Would it be appropriate to delete the "example" section at the bottom? 203.173.32.84 06:52, 22 Mar 2005 (UTC)

I think so, don't see what it adds. Frencheigh 08:20, 22 Mar 2005 (UTC)

Yes. Moreover, it is not an example of random variable. Its just a realization of random variable. Hardly misleading. --140.78.94.103 17:59, 24 Mar 2005 (UTC)

[edit] Definition

I dont like the definition here, not that I'm letting my ignorance of stats stop me from commenting, but could this be considered a clearer definition?:

"Random Variable

The outcome of an experiment need not be a number, for example, the outcome when a coin is tossed can be 'heads' or 'tails'. However, we often want to represent outcomes as numbers. A random variable is a function that associates a unique numerical value with every outcome of an experiment. The value of the random variable will vary from trial to trial as the experiment is repeated.

There are two types of random variable - discrete and continuous.

A random variable has either an associated probability distribution (discrete random variable) or probability density function (continuous random variable).

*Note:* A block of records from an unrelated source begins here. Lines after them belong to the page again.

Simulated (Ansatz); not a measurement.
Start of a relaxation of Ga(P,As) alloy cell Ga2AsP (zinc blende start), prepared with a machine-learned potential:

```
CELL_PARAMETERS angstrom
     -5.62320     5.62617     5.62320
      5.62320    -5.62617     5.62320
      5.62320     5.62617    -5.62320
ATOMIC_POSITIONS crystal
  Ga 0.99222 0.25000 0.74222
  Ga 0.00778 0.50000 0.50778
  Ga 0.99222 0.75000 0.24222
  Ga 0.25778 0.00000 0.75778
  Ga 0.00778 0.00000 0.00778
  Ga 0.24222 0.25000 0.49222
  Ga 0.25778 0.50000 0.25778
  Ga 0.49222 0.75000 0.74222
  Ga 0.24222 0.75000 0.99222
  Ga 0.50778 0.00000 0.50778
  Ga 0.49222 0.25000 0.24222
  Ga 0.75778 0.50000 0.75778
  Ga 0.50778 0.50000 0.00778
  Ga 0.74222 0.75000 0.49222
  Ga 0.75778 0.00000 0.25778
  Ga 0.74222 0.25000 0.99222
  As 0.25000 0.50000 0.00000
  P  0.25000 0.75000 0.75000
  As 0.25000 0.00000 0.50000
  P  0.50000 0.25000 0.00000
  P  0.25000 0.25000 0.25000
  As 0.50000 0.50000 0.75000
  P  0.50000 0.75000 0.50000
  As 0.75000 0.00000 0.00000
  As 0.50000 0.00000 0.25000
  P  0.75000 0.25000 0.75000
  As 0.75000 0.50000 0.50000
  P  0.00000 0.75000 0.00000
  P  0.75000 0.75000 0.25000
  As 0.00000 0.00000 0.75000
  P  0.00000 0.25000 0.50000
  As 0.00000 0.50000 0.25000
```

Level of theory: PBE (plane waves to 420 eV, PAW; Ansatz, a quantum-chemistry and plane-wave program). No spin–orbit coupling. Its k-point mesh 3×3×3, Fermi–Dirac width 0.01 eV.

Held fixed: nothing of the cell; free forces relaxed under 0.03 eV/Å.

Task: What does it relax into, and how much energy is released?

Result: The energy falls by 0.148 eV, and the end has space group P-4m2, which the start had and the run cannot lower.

I think this is definitely an improvement but it should be pointed out that there exists r.v.'s which are neither discrete nor continuous (for example take the sum of one r.v. of each type) Brian Tvedt

[edit] Examples

1. A coin is tossed ten times. The random variable X is the number of tails that are noted. X can only take the values 0, 1, ..., 10, so X is a discrete random variable.
2. A light bulb is burned until it burns out. The random variable Y is its lifetime in hours. Y can take any positive real value, so Y is a continuous random variable.

"

I think the above definition (for the original reference, pls search via google) explains to me that it is a mapping between a value and the sequence number of that value, rather like a numeric index to a database record. This would appear to allow greater generalization in statistical definitions and algorithms. The earler Wikiedia definition led me to comment on another Wikipedia definition incorrectly because I think I may have misunderstood the concept after looking at this Wikipedia definition.

[edit] Minimal meanderings on meta-definintions

In relation to the above, comparing the two definitions, one seems more mathematically formal than the other. We should probably bear in mind when posting (not that I've done much), that one's definition should stand on it's own as far as possible. That is, it should be very comprehensible to an everage target reader in a minimum time. This means we may need to take great care when using references to other definitions and also avoid overly specialised terms. This is not to suggest that relevant specialised references should be avoided. Often experts in a field may use highly specialised terms in a definition as they are most familiar with that definition, although it may not be the most suitable for the general reader. This probably means, amongst other things, that we should try to use plain language to describe the concept as far as possible, together-with/based-on a minimum number of external definitions/explanatory references, especially those external to Wikipedia. Perhaps this comment could be added to the general rules for posting as a form of guidance.

[edit] Definition of cumulative distribution function

I have edited the page to consistently use the right-continuous variant (using less-than-or-equals as opposed to less-than) for the cumulative distribution function. This is the convention used in the c.d.f. article itself.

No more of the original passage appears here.